So at what point in negotiations did you realize, “We don’t want him to replace Michael. We want him to replace Jo”?
It’s not just replacing Jo. He’s on many episodes.
I know, but he has that job. He’s not the branch manager.
That was from the very beginning. It kind of built together: his interest and willingness to increase his time grew as we started talking about the character. At first it was just for a few episodes. He also got to see our process, which is something he didn’t know about going into the show. You don’t wait around for an hour and a half of four takes. You wait 15 minutes for lighting and do 10 takes.
What does having him as the new CEO do for you as opposed to having him as the branch manager?
We’re having him have family in town, so he’s up a lot. And I think when he’s in it, he feels like the manager. He’s there in the conference room. Whoever the manager is, I’m not saying who, but when your boss is there, your boss is there. That’s the boss. That’s the person who makes the announcements.
So you said you’re not going to tell me who the new branch manager is. Can you at least tell me that you’re not bringing anybody else in from outside?
Okay, then I’m just going to say a few things, and you can just respond to them or not.
You did the episode where Dwight was in charge, that was a wonderful episode. But at the same time, Dwight comes across as an utter lunatic, and appears ill-suited to it. Was that your intention for that episode, and/or what you took out of it?
Okay, then you have Jim, whom you’ve said to me in the past that, when you did the co-manager thing, you didn’t feel was very good for the character.
And yet he seemed to be moving towards a leadership position in the finale and he worked well with Spader.
You’re smiling a lot, and yet you’re saying nothing.
That is true. However, I don’t know if I should play this game with you. Because you’re very smart and you’ll go through everyone and it’ll be over. Here’s the thing: I’d like to do this for the audience. I want them to find out in the fall.
That’s fair. Because you ended on a cliffhanger, and my reaction was, “That’s silly. The casting is going to be announced in Entertainment Weekly, or Deadline or whatever, and it won’t be a surprise by September.” But now at least this part may be a surprise.

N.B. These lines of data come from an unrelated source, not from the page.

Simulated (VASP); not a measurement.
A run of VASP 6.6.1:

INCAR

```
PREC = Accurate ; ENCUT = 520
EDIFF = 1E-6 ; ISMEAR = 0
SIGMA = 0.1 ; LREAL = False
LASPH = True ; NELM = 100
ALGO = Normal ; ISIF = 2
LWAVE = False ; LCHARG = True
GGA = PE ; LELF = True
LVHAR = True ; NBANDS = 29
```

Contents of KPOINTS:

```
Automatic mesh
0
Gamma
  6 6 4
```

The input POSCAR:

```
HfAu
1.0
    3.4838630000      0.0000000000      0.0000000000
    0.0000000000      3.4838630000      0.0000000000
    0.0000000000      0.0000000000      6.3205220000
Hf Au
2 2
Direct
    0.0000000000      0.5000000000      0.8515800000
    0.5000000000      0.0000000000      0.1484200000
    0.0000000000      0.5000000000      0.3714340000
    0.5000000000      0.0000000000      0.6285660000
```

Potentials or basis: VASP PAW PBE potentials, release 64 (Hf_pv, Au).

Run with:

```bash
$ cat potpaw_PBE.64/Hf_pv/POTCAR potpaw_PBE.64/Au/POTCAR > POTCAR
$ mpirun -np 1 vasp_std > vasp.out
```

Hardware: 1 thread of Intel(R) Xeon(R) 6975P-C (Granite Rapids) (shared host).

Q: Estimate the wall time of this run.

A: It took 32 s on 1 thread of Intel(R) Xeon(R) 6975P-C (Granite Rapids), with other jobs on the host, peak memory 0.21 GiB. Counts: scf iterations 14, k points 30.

Yeah, as long as somebody else doesn’t leak it. I mean, it’s not the story of the century! It’s not a White House scandal. But if people can keep quiet about this television show, we’d appreciate it.
I want to get back to the episode where Dwight was manager, because that’s the one episode you did there at the end that was not with any stunting. No Will Ferrell, no guest stars, and that seemed to be the episode – unrelated to Michael’s exit – that people were most satisfied with from the season. When you look at that episode, what did that make you think in terms of the ensemble you already had?
I was really happy. That’s exactly it. It was the only one where we truly tested out the idea of life without any outside people. We’d always been telling each other, “Gosh, we love this cast, everyone can do it. We can move forward with them.” And then there it was, and it totally worked. We were really relieved.
But you’re still bringing in somebody from the outside in Spader. Was there a sense that Steve leaves a big void and it would be nice to bring someone in? Is it that it gets the show attention at such a late date?
It really wasn’t that. It was more about just getting excited about something new that we wanted to write about. I do this all the time. I keep bringing people in. I went into the season thinking we didn’t need any new writers, and then I ended up hiring three, because I just loved their work and got excited about them.
That’s something that’s come up: that office is very heavily-populated at this point. Gabe is still part of the show, and you, and whoever’s the branch manager is the branch manager, and Pam is the office administrator, and there’s Erin, and is the executive secretary whom DeAngelo hired sticking around?
So that’s one less person, but there’s a lot of people in that place, including Darryl up from the warehouse. You had a big cast to begin with, going back to the season 2 cast, so how do you make that work?
Here’s how we do it: we need to have some episodes where some people don’t have much. We need to move it around, and “this episode highlights Pam” or “this episode doesn’t have Andy much” or “Darryl has two lines in this one and has an A-plot in this one.”
What was the thinking behind Pam as office administrator?
It gave her more to do. It made her interact with more people. Also, her character started to feel like she couldn’t be a receptionist anymore. She had gone out, had tried to do other things that hadn’t worked. It had got a little sad, and it felt like a failure when she wanted more.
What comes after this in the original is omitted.